The latest news out of the Federal Reserve could spell trouble for most Americans while simultaneously doing nothing to help those who need it most.
Fed Chair Jerome Powell has stated more than once this year that the housing market needs a “reset” though he clarified this more recently to mean a “correction” – what does this mean for us regular Americans?
A lot of people think the unspoken part of this is a drop in house prices and, thus, house values. Does this mean that housing will be available to more people than before? Not necessarily. According to statista.com, about 65% of Americans are homeowners – a number that is slightly higher than it was when home prices and interest rates were low during the 2010s after the big crash. So we actually have more homeowners now that prices are higher. And as far as making homeownership accessible to more Americans, home prices are not even the biggest obstacle for prospective homebuyers; according to credit.org the 4 major obstacles to homeownership include bad credit, debt, lack of down payment funds, in addition to limited budget options (this last one does have a bit to do with home prices, though prices are not the only budgetary factor to consider in homeownership). This same site lists that 83% of millennials (Americans born between 1980 and 2000) with debt find it hard to minimize – a staggering number, especially when you consider that student loan debt is for life and not forgivable through the traditional financial avenues available to those who need to start over (bankruptcy, etc.).

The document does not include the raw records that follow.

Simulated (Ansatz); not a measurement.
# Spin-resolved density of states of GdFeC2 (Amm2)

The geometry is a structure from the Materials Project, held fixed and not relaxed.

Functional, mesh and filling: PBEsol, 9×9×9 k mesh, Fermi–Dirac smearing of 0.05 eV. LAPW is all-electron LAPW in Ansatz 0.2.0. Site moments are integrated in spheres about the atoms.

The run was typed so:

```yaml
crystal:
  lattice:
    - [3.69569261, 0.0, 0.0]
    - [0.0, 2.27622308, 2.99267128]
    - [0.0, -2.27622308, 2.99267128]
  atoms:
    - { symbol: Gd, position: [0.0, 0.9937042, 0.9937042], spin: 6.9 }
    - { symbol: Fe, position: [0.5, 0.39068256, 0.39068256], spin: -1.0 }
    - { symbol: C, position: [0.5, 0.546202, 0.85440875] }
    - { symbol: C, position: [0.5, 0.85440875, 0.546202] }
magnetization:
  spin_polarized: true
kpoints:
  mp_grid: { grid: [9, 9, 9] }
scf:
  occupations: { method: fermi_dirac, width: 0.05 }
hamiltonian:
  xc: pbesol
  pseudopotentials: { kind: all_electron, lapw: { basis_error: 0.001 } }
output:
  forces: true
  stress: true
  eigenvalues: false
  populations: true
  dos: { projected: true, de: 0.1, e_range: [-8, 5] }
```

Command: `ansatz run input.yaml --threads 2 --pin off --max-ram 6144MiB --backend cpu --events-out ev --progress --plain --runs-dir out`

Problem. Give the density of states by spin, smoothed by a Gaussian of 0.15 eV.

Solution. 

So if high prices aren’t the exclusionary factor that they are being made out to be, does it make sense to pursue a decline in home values? If it does not make housing more affordable for prospective homebuyers AND it risks current homeowners losing equity (and perhaps ending up upside down in their mortgage), does it make sense to pursue this end?
The Federal Reserve, though tasked by Congress to enact policies that promote “maximum employment,” does not have the authority to enact policies that help prospective homebuyers shed debt, build credit, or otherwise leverage their financial situation for a better future for themselves and their families – this is all on our legislators. Looking at the major obstacles to homeownership, it is hard to see how an ends that promotes the disappearance of equity for so many while simultaneously NOT improving conditions for anybody is the proper course of action. There are many factors contributing to the unavailability of homeownership to many, and high values is not necessarily the “boogeyman” that the layman might consider it to be.